The IRS may select your return for examination, particularly if you claim substantial foreign tax credits or have complex multi-tier structures. During an audit, examiners will scrutinize whether foreign taxes were actually paid or properly accrued, whether they qualify as creditable income taxes versus other types of taxes, whether limitation calculations were performed correctly, and whether income was properly sourced and categorized. You must be prepared to produce foreign tax returns, receipts of payment, documentation of deemed paid calculations, and evidence supporting your earnings and profits computations.
If foreign tax amounts change after you file—perhaps you finally pay accrued taxes or receive a partial refund—you have ongoing obligations. For changes resulting in U.S. tax deficiencies, you must generally file an amended return by the due date of your return for the year the redetermination occurs. When filing the amended return, you must provide detailed information about the original accrual dates, payment dates, foreign currency amounts, and exchange rates. The IRS will calculate interest on any resulting deficiency or overpayment from the original return's due date.
Excess foreign taxes that cannot be used in the current year due to the limitation carry forward to future tax years. You must track these carryforwards carefully using Schedule K, which reconciles the prior year carryover with the current year usage and ending balance. These carryforwards can be used in any of the next ten years (subject to certain exceptions), but only against foreign income in the same limitation category. The carryforwards do not extend your filing deadline or require separate forms—they simply appear on future Forms 1118 when you have foreign income in that category.
The election to claim a foreign tax credit (versus a deduction) is made annually on a tax-year-by-tax-year basis. However, certain elections within Form 1118—such as the election to translate foreign taxes at the payment date exchange rate rather than the average rate—apply to all subsequent years and can only be revoked with IRS consent. Pay close attention to which choices are annual versus permanent.
FAQs
Can my corporation claim both a foreign tax credit and a deduction for foreign taxes in the same year?
No. The choice between claiming a credit or a deduction is made annually, and it applies to all foreign taxes paid or accrued during that year. You cannot split the treatment—taking a credit for some foreign taxes and a deduction for others. However, certain specific taxes disallowed for the credit (such as taxes related to international boycott operations) may still be deductible even when you elect the credit for your other foreign taxes. The election is made by completing and attaching Form 1118 to your return; failing to attach Form 1118 means you must take a deduction instead.

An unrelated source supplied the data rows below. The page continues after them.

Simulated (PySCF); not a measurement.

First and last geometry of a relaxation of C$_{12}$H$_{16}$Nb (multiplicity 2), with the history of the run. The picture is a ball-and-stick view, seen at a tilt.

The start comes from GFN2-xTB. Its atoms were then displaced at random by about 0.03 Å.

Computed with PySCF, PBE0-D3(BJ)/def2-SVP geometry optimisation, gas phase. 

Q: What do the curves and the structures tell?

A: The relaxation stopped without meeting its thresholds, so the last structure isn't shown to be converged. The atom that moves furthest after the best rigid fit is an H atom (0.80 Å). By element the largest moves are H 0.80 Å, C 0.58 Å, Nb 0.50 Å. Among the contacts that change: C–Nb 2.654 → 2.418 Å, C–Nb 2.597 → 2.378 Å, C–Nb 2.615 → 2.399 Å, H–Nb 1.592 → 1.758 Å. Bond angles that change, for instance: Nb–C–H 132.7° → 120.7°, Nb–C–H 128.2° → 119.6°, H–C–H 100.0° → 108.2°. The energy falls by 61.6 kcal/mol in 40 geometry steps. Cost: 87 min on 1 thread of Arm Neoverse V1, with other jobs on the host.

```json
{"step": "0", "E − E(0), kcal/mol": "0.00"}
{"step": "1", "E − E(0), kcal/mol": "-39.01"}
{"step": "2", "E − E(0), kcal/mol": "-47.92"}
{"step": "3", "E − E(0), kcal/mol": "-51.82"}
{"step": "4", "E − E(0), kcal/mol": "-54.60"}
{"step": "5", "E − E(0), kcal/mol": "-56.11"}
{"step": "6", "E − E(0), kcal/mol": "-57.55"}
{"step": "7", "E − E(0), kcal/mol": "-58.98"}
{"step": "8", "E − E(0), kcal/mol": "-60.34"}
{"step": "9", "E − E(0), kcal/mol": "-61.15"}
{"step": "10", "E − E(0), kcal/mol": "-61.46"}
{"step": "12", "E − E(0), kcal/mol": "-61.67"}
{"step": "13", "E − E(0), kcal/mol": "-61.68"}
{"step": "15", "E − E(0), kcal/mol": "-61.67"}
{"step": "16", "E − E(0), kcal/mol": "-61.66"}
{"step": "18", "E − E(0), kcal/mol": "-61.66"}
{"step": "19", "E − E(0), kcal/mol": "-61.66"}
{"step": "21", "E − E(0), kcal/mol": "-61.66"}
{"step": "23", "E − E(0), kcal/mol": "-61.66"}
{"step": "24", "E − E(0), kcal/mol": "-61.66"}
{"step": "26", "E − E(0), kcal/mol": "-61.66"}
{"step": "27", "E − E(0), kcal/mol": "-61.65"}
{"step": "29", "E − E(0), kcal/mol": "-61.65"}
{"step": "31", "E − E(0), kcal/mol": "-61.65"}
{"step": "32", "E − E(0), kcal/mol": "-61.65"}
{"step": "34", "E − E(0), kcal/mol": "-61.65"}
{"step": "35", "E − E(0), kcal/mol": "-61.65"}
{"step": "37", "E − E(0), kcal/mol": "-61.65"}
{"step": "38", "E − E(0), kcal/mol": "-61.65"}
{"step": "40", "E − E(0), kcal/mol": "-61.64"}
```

What happens if the foreign taxes I accrued turn out to be different from what I actually paid?
This creates a "foreign tax redetermination" that requires you to recalculate your U.S. tax liability. If you ultimately pay less foreign tax than you accrued and claimed as a credit, you owe additional U.S. tax plus interest. If you pay more, you're entitled to an additional credit (subject to the limitation). For tax years beginning after 1997, if you don't pay accrued foreign taxes within two years after the close of the tax year to which they relate, the same rules apply—you must reduce your credit. File an amended return with a revised Form 1118 and provide detailed information about the accrual dates, payment dates, amounts in foreign currency, and exchange rates. The special 10-year period under section 6511(d)(3) generally keeps the statute of limitations open for these adjustments.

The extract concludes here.